Purpose of the work
It is easier for large buildings to meet the requirements of airtight construction than for small buildings since the proportion of internal air volume to envelope area is more favorable. In large buildings, typical leakages,also found in single-family homes, bear a higher risk. The lift and driving forces for leakage flows are stronger. In addition, building components and connections prone to risk take up a larger area in the respective clusters of rooms or apartments. Besides the leakages in the building envelope, internal leakages are also important. In small buildings they are of less importance, but in large buildings they are to be avoided for purposes of soundproofing and fire protection. The question as to whether the measurement of individual sections/apartments of a building allows for deriving statements on the airtightness of the building as a whole is also of interest.
Method of approach
Guard-zone measurements of individual apartment units or clusters of rooms as well as conventional pressure differential measurements were carried out consecutively in a series of apartment buildings (V > 2 000 m³, WE ≥ 10), . Comparing the two testing series, the airflow determined can be separated into that of leakages in the building envelope and of internal leakages. A statistical analysis of the results shows a connection to different building components and joints and thus a system behind the distribution of leakages in the building envelope and internal partition areas.

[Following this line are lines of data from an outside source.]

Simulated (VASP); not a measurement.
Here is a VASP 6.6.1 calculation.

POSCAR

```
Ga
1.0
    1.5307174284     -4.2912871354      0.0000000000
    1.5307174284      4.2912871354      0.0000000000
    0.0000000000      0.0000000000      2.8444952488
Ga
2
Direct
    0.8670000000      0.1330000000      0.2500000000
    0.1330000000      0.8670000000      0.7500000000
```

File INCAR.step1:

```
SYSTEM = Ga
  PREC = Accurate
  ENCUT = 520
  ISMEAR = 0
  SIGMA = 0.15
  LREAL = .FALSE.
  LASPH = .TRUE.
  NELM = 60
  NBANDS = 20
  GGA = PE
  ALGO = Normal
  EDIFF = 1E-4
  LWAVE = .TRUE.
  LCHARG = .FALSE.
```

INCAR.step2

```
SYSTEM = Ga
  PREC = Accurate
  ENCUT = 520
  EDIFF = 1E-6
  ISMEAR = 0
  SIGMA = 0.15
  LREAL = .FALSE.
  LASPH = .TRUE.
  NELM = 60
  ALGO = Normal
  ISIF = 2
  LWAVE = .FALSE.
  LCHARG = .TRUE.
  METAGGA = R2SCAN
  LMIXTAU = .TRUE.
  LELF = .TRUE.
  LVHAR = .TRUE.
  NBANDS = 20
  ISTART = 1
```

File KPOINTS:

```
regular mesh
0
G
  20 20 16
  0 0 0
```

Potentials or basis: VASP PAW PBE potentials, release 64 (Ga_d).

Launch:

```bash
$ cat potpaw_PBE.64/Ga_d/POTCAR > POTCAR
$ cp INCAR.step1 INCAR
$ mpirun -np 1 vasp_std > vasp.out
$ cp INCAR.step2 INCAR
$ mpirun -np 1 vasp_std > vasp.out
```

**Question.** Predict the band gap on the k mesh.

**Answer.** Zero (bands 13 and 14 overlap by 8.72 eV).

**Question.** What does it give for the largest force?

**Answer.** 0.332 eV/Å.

Content of the presentation
The presentation provides the first results from the current testing series together with the measured objects and the metrological methods. It also elaborates on the limitations of the method of approach, as well as obstacles in preparation, measurement, and evaluation. It concludes with recommendations for comparable measurements and a discussion of outstanding points.
Results and assessment
There is a system to the distribution of leakages in the building envelope with a significant accumulation in roof and floor areas. With regard to internal leakages, there are no available results that could be generalized. However, in particular when it comes to the calculation of infiltration, it may make sense to review the general distribution of the leakage flow. It would, for example, be possible to distribute the air flow based on the envelope area (air permeability at 50 Pa) q50 to the part of the envelope area of the individual zone that is in contact with outside air.
A review of the blanket infiltration approach is recommended. Some preliminary work for a reviewed draft of the German and European Industrial Standard DIN EN 12831 Heating Systems in Buildings – Method for Calculating the Standard Heating Load has already been done. The standard is currently being reviewed at European (it goes by PR EN 12831-1:2014- 11) and ISO level. A checklist or leaflet with recommendations from the FLIB (Association for Airtightness in the Building Industry) for the measurement of large buildings, including the general procedure and complementing recommendations makes sense to facilitate the testing of large buildings. Further measurements are necessary in order to be better able to evaluate the distribution of internal leak.